The vast pool of Indian contract workers who had immigrated to South Africa starting in the late 19th century had found common ground with Black citizens as another oppressed minority there. India was among the first countries to join what became an international movement to isolate South Africa through commercial and cultural boycotts, and to exert economic leverage by pressuring corporations, universities, foundations and pension funds worldwide to divest themselves of holdings in South African companies.
Mr. Reddy embraced that effort.
“He had to face many obstacles and antagonisms, coming from the Western Powers mainly,” Mr. MacBride said, “but he had the skill, courage and determination necessary to overcome the systematic overt and covert opposition to the liberation of the people of Southern Africa.”
Enuga Sreenivasulu Reddy was born on July 1, 1925, in Pallapatti, a village in southern India about 90 miles north of Madras. His father, E.V. Narasa Reddy, ran a mining company that exported mica. His mother was a homemaker.
His father was jailed for participating in Gandhi’s protest campaigns, and his mother sold her jewelry to raise money for Gandhi’s efforts on behalf of India’s lowest caste, the so-called untouchables. Enuga himself led a strike as a high school student.
After graduating from the University of Madras in 1943, he intended to earn an advanced degree in chemical engineering in Illinois, but the shortage of ships immediately after World War II delayed his arrival in the United States until the middle of the semester.
When he finally did arrive, in New York, he decided to stay in the city, deciding that he could better keep abreast of events in India from there. Having forgotten by then much of the math he had learned as an undergraduate engineering student, he switched to political science and earned his master’s degree in the subject from New York University in 1948. He continued his studies at Columbia University.

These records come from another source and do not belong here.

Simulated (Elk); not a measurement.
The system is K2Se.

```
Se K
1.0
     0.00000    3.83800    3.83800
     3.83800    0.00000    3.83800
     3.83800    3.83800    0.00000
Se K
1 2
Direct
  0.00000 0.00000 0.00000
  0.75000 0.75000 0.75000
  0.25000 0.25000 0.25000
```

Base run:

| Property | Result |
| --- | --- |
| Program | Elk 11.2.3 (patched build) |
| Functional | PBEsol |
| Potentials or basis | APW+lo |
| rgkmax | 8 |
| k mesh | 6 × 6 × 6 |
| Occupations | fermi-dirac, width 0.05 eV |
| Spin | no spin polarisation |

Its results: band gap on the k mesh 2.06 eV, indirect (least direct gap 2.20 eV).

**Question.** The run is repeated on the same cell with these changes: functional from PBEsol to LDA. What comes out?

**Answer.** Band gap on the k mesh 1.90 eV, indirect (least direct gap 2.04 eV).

He married Nilufer Mizanoglu, a translator of the poet Nazim Hikmet. She survives him, along with their daughters, Mina Reddy and Leyla Tegmo-Reddy; four grandchildren; and three great-grandchildren.
Utterly broke after a two-month U.N. internship, Mr. Reddy was hired by the then-fledgling United Nations in 1949 to conduct research as a political affairs officer.
In the late 1940s, he became active in the Council on African Affairs, a group led by Paul Robeson and W.E.B. Du Bois. It initially drew mainstream progressive support but faded after the government declared it a subversive organization in 1953 because some of its leaders had Communist ties.
By then, India had gained its freedom from the British, a moment, Mr. Reddy said, that should have been the beginning of the end of colonialism.
“I had a feeling that I did not do enough,” he said in the 2004 interview. “I did not make enough sacrifice for India’s freedom, so I should compensate by doing what I can for the rest of the colonies.” When he joined the U.N., he added, “that feeling was in the back of my mind.”
After he retired in 1985, by then holding the title of assistant general secretary, Mr. Reddy wrote histories of the Black liberation and anti-apartheid movements and the links between India and South Africa.
He was awarded the Joliot-Curie Medal of the World Peace Council in 1982. In 2013, he received the Order of the Companions of O.R. Tambo from the South African government, an honor named for the former African National Congress president-in-exile.
When Mr. Reddy celebrated his 96th birthday last July, the Ahmed Kathrada Foundation, a South African organization opposed to racism and corruption, congratulated him for a lifetime of “working tirelessly in support of the liberation movement” and “forging an unshakable bond between South Africa and his homeland, India.”